Is this the birth of the modern American western?

Is this the birth of the modern American western?

Hell or High Water was the only good modern western recently

Before that it was True Grit and No Country for Old Men.

Don't say TAoJJbtCRF either, that had a western/southern setting but it was not a western.

mah nigga
HoHW was so good

>Don't say TAoJJbtCRF either, that had a western/southern setting but it was not a western.

How is a movie set in the late 1800s west, about outlaws, train robberies, and the mythology of the old west not a western?

Is The Man Who Shot Liberty Valance not a western either?

Yes may jews make more films yearning for the death of white men and open borders

It's a drama about the possibly homosexual desires of one man to become another

It's not a western. Neither is The Man Who Shot Liberty Valance.

Possible as that poster art is a nod to the Searchers

>An important plot undercurrent is the obvious mutual attraction between Ethan Edwards and his brother's wife, Martha. Though no dialog alludes to it, there are a multitude of visual references to their relationship throughout the film.[32][33][34] Some critics have suggested that this unspoken passion implies that Debbie—who is specifically described as eight years old, as Edwards returns from an eight-year absence—may be Ethan's daughter. Such a situation would add further layers of nuance to Ethan's obsessive search for Debbie, his revulsion at the thought that she might be living as an Indian, and his ultimate decision to bring her home—and then walk away. Beyond the ostensible motivations, it might depict a guilt-ridden father's need to save the daughter he made by cuckolding his brother, then abandoned

What defines a western then, and who made you that authority

Bone Tomahawk was a pretty good recent western.
Slow West too.

HoHW was okay, but nothing special.

It cant be that good can it? Be real with me.

just go see it, nigger.

That was 3:10 to Yuma, which Mangold directed anyways

I think modern is the operative word, not a so-so remake

Eat a bullet capeshit faggot

>FOX delivers the best capeshit in the entire genre, the only one with an ounce of artistic merit
>Not the billion-dollar making Marvel Studios
>Not Warner and the visionary genius of Snyder
>Fant4stick, X-Men Apocalypse and X-Men Origins FOX

This timeline is fucking bizarre

>the only one with an ounce of artistic merit

what about The Dark Knight trilogy

only good shots here are man on the boat and close up of Zod's bloody face.

I disagree

For all his faults Snyder has more than enough visual imagination and unironically parallels/tonal metaphors to outweigh the entirety of Marvel and Sony They hire too many TV directors who just competently do things without and style or splendor.

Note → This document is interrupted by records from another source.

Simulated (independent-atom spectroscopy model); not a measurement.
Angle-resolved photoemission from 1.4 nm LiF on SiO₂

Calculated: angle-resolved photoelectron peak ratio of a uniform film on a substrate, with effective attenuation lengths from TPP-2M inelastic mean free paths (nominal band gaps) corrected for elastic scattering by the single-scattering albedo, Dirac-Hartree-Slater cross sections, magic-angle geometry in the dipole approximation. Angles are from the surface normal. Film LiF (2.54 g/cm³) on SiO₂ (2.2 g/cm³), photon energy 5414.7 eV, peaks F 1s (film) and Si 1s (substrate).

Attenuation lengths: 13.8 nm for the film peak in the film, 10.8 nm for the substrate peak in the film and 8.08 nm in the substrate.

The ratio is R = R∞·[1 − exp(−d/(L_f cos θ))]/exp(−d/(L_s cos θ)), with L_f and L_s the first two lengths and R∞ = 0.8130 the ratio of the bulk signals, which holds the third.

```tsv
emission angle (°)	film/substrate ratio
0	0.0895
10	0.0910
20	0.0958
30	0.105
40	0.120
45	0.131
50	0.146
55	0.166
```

writing > acting > visuals

>dick imagery
>artistic merit

For me, a movie has to fulfill an interesting/pleasing aesthetic and emotional effect above all else. "Smart" dialogue doesn't work for me if it's presented in an ugly visual way. As a visual medium I'd think it's extremely important to place that first. Otherwise you may as well be watching a play or reading a book.

Whatever produces the most feeling is the most important to me. It can be gorgeous but emotionally vapid and I'm left just as empty as if it was ugly and vapid.

/thread

The subject of imagery has nothing to do with whether or not it has merit. Sexual imagery certainly isn't without merit just because immature teenagers can't handle it.

seriously, what makes a movie a western?

I think that something that's at least pretty and vapid is much better than something that's ugly and vapid. It's doubly offensive to the senses.

Existentialism
Conflicts between society/order and lawlessness/freedom
Conflict between the self and the other
Vast wide landscape shots
The march of technology/industry
The viewpoint of the common man/poor to lower-middle class
Horses

westerns are about standing for justice, defending the innocent and killing the wicked.

Sure Jesse James is about a guy that killed jesse james but it doesnt into the same kind of themes of your typical western

Pretty and vapid is like half of Terrence Malick's filmography, so yeah I'd say on average it's better.

It sucked dick.
No plot, the movie.
Suicide Squad actually had a plot

>westerns are about standing for justice, defending the innocent and killing the wicked.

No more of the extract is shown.